Diameter at 54" above ground level is the same as the base, trunk does not taper at all, which calculates to an age of just over 163 years...I have a smaller black walnut out back that I grew from a seedling, going to measure that one when I go back out as I know it is 17 years old.
I do pretty well with a vise to crack them. You can control the break point and catch the fragments as they fall. I've tried to figure out which way to orient the nuts in the vise to get the best breaking pattern, but haven't settled on a particular way yet....seems pretty random how they break.
I don't mind the flavor of the nuts afer the husk has gone black, so I usually wait until then to harvest. I put on some rubber boots and gloves and squish the nuts out of the softened husks. I wait until they dry a bit before shelling them, so my hands don't get quite so stained.
Chuck
I was told black walnuts are not ok to eat?

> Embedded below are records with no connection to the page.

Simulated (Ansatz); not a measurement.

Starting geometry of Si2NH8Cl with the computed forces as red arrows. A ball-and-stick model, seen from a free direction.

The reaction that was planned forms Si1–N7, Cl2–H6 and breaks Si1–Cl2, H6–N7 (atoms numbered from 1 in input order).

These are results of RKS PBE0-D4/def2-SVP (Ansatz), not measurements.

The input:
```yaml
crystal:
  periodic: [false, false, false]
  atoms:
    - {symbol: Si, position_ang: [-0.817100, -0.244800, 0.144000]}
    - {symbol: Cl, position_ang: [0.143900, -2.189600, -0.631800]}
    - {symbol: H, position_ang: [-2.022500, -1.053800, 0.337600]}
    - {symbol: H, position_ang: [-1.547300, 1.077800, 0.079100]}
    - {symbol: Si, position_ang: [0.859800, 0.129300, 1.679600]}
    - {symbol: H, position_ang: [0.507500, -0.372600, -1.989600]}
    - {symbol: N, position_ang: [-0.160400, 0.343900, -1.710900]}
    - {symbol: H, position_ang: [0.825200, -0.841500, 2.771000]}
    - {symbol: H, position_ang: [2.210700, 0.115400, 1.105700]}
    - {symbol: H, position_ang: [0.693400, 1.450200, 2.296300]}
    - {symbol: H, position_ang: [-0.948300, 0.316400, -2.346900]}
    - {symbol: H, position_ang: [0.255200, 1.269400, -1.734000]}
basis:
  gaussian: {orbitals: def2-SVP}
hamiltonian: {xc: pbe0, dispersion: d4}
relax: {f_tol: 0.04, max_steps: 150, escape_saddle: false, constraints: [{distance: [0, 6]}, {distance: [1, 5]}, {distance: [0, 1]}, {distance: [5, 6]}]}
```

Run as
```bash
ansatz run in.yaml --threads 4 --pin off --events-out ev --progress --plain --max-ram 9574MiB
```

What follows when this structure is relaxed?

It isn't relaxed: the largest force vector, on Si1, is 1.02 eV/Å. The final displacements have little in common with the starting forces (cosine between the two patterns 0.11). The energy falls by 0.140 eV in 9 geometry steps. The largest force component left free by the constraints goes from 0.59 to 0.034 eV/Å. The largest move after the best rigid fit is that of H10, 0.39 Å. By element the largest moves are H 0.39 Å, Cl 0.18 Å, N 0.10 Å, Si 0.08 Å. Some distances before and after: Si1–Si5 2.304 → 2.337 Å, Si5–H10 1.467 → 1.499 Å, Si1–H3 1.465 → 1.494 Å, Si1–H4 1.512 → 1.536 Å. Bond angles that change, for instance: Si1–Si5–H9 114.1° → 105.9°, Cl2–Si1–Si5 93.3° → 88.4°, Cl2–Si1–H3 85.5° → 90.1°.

If you were here in Missouri, you could probably sell those nuts to the Hammond company. They may be the only commercial source for black walnut meat. I remember seeing a hulling machine set up in one of the small towns along the road that runs east on the north side of the Missouri form Jefferson City. Folks were waiting with pickup truck loads of the nuts waiting to hull them. I only have one small black walnut tree on my place and it didn't make any nuts this year. When it does produce, the bucket or so it makes is all I care to crack anyway.
Chuck
Yeah!
I went out to my creek bed and measured a white oak that had come down.
By the formula it is 180 years old.
A branch has rings on it that I counted at about 100. Somehow I don't see this working out, the formula, that is.
If I can get the saw through the base this weekend, I'll go back and count the rings.